34 As to the first step, his Honour pointed out (pars 30, 31) that the exercise of the identification and valuation of the property of the parties is undertaken typically, though not invariably, as at the date of the trial. This is usually the preferable approach although appropriate separate and special consideration should be given to contributions to value made between separation and trial.

Determination

35 The evidence supports the findings, which I make, that there was a de facto relationship between the parties from about Easter 1995 until 27 July 2004, being a period of over nine years, and that the application for the orders sought was made within the period of two years after the date on which the relationship ceased at a time when the plaintiff was resident in New South Wales. Accordingly, the requirements of s15(1), s 17(1) and s 18(1) of the Act are met.

36 The asset of the parties for the purposes of s 20(1) is the property at Stockton which is held by them as joint tenants. The building thereon consists of two unfinished units, one downstairs and one upstairs, each of four bedrooms with a double garage. At the date of trial the estimated market value of the downstairs unit (unit 1) was between $600,000 and $650,000, and of the upstairs unit (unit 2) was between $690,000 and $740,000. Thus the total estimated market value is between $1,290,000 and $1,390,000.

37 There is no evidence of other assets of either the plaintiff or the first defendant at the date of separation or at trial with exception of the first defendant’s interest as a shareholder in the company until it was wound up on 17 August 2007.

38 The liabilities of the parties are as follows:

39 As at 13 November 2008 the parties were indebted to the second defendant in the total sum of $1,233,182.10 of which the sum of $693,402.81 is payable under the home loan, and the sum of $539,779.38 is payable under the commercial loan. The second defendant claims recovery of the debt from the parties.

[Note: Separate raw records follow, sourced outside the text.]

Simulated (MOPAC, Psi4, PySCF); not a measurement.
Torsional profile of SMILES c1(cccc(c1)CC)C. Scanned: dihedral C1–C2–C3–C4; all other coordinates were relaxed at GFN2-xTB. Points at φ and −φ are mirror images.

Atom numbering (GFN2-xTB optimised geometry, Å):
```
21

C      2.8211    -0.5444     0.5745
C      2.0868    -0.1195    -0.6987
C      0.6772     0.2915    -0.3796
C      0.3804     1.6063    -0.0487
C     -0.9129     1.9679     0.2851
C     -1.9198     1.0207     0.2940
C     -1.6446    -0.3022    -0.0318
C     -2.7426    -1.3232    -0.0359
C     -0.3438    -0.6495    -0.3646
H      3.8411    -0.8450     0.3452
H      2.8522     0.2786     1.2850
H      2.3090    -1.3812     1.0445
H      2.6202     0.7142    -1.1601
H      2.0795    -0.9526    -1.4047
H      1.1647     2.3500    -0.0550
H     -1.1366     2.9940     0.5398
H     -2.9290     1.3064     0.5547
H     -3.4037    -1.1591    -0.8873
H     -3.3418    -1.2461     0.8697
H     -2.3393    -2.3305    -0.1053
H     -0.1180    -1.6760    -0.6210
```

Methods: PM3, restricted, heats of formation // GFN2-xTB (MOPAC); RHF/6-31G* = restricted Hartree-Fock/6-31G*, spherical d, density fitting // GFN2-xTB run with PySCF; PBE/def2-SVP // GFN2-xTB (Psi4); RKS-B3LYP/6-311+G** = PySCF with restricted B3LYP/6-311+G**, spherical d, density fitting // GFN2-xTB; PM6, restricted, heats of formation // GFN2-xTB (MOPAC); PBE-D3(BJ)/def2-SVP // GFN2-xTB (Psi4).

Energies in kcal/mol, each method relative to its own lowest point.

40 The parties are liable under the contract for the sale of unit 1 to the fifth and sixth defendants, and for the repayment of the loans from them of $50,000. The fifth and sixth defendants claim that the provision of the property as security for the home loan and the commercial loan was made without their knowledge and consent. In their cross-claim against the parties they seek orders that the plaintiff and the first defendant complete the works stipulated in the contract for sale of land dated 13 May 1999 to enable the registration of the strata plan, that they register the strata plan necessary to complete the sale and transfer provided for in the contract for sale and that they pay the cross-claimants’ costs of the proceedings.

41 Outstanding council and water rates payable to Newcastle City Council are estimated at between $15,000 and $20,000.

42 With respect to contributions made directly or indirectly to the acquisition and maintenance of property, and to the parties’ financial resources, the evidence does not enable the making of a detailed analysis or findings as to quantum or extent. However, it is clear that during the relationship each made payments from earnings or other resources under the mortgages and towards the costs and expenses of the property and the household. For example, for the property the plaintiff paid the deposit of $10,000 from monies given to her by her father, and the first defendant put in sum of $17,000 received from the sale of his boat. It is also clear that contributions were made by each from time to time to meet living, household, and family needs.

43 It is significant that throughout their relationship it was the common intention and underlying purpose of the parties that the purchase and development of the property would be to provide the home for themselves and their children. The purpose of the sale of unit 1 to the fifth and sixth defendants, and of the borrowings from them of $50,000, was to provide funds for the development of unit 2 which was to become their actual home.

44 In addition to the substantial assistance provided to the first defendant by her activities as homemaker and parent, the plaintiff also facilitated directly and indirectly the furtherance of his commercial interests. She made non-financial contributions to the acquisition and improvement of the Stockman’s Café by work of a managerial kind which included staff training, rostering, purchasing stock, cooking, banking and accounting. She provided similar assistance for the businesses of “Mangrove Jack’s Take Away”, “Mangrove Jack’s Seafood Restaurant”, and “Stockton Bite Take Away”. As to some of these, she was also directly involved in activities which included design and set up, the selection and purchase of furnishing, cutlery, and utensils.

45 So far as I have been able to ascertain, neither party has made any contribution towards the property since about the end of 2005.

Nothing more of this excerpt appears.